Hence, the narrowing of the strength distribution of the monitoring sample caused the Wilcoxon rank sum test to (correctly) indicate a reduction in the present resource relative to the in-grade population but gave little insight into whether the monitoring sample supported the existing design values, which were based upon the lower tail of both distributions (Kretschmann et al. 2014).

In this work, FPL researchers recommend a revision to ASTM D1990, Section 14 (and related sections), in which one-sample testing replaces the existing Wilcoxon rank sum test for detecting changes in characteristic values specifically over time (ASTM International 2019). In addition, we propose one-sample tests that are specific to the distributional parameter(s) on which the characteristic values are based, rather than the general “stochastic differences” approach offered by the Wilcoxon test. We argue that testing procedures should be, at the very least, related to the methods initially applied to establish the published characteristic values. For example, if the characteristic value is based on the 5th percentile, then the test should focus its detection capabilities on the 5th percentile, e.g., a simple non-parametric test; if the characteristic value is based on the mean, then the test should focus its detection capabilities on the mean, e.g. the one-sample t-test. We show by simulation that this revision will significantly reduce the likelihood of Type I and Type II errors in these statistical procedures, potentially saving countless dollars by avoiding unnecessary lumber testing and improving the overall integrity of the monitoring process.

This paper is organized as follows. First, we explain the purposes of the monitoring program and the current testing paradigm before detailing our recommended revision to the program guidance in ASTM D1990. We then exhibit a systematic simulation that mimics the testing procedure normally followed under the monitoring program and present results of said simulations for both the Wilcoxon and the alternative tests for both modulus of elasticity (MOE) and modulus of rupture (MOR). In the last section, we provide some concluding remarks and restate our recommendations for updates to the monitoring program. Appendices discuss some mathematical modeling details and further expand on some findings in the paper.

Background

A characteristic value can assume one of three possible forms, each computed from a sample of the resource property:

  1. The sample mean, used for the modulus of elasticity (MOE),

  2. The sample median1, or

  3. The 75% Lower Tolerance Limit (LTL) for the 5th percentile, used for the modulus of rupture (MOR).
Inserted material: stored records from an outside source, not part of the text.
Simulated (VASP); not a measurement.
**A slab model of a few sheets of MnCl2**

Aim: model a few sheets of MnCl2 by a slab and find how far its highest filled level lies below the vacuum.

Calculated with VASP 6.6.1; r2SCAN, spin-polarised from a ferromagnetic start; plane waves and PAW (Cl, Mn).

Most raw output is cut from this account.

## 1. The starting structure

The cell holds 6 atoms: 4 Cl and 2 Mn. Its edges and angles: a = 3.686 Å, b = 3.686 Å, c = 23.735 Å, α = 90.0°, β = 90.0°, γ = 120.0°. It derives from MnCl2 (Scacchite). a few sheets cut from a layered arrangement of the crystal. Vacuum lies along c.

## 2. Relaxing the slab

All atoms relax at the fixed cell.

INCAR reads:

It should be noted that while these are the values assumed by the characteristic values, if perfect information was available about the properties, they would be given their corresponding population values; that is, the population mean would be used for the mean, the population median would be used for the median, and the population 5th percentile would be used for the LTL of the 5th percentile. This is important to consider when performing statistical test, and it is the reason why we use the unknown population parameters in the statement of our hypotheses discussed later.

Lumber properties can change over time. These changes can be due to a variety of reasons, e.g., advances in forest management practices, growth rates, mill processes and technologies, or grading procedures. The monitoring program was instituted as a result of the recognition of these factors. Kretschmann et al. (1999) stresses this point:

Independent grading agencies have a strong interest in determining whether significant change (particularly a decrease in material properties) in the lumber resource has occurred.

ASTM D1990 defines monitoring as

a periodic review of a subset of structural properties of a lumber cell to determine if a potential downward shift from the assigned values indicates a need for an evaluation or reassessment, or both, of allowable properties developed with this practice.

ASTM D1990 further states that a fundamental purpose of monitoring is to

determine if there is sound evidence to believe that there has been a change in the product performance sufficient to justify an evaluation … or a reassessment.

Evaluations and reassessments are primarily performed to establish new characteristic values.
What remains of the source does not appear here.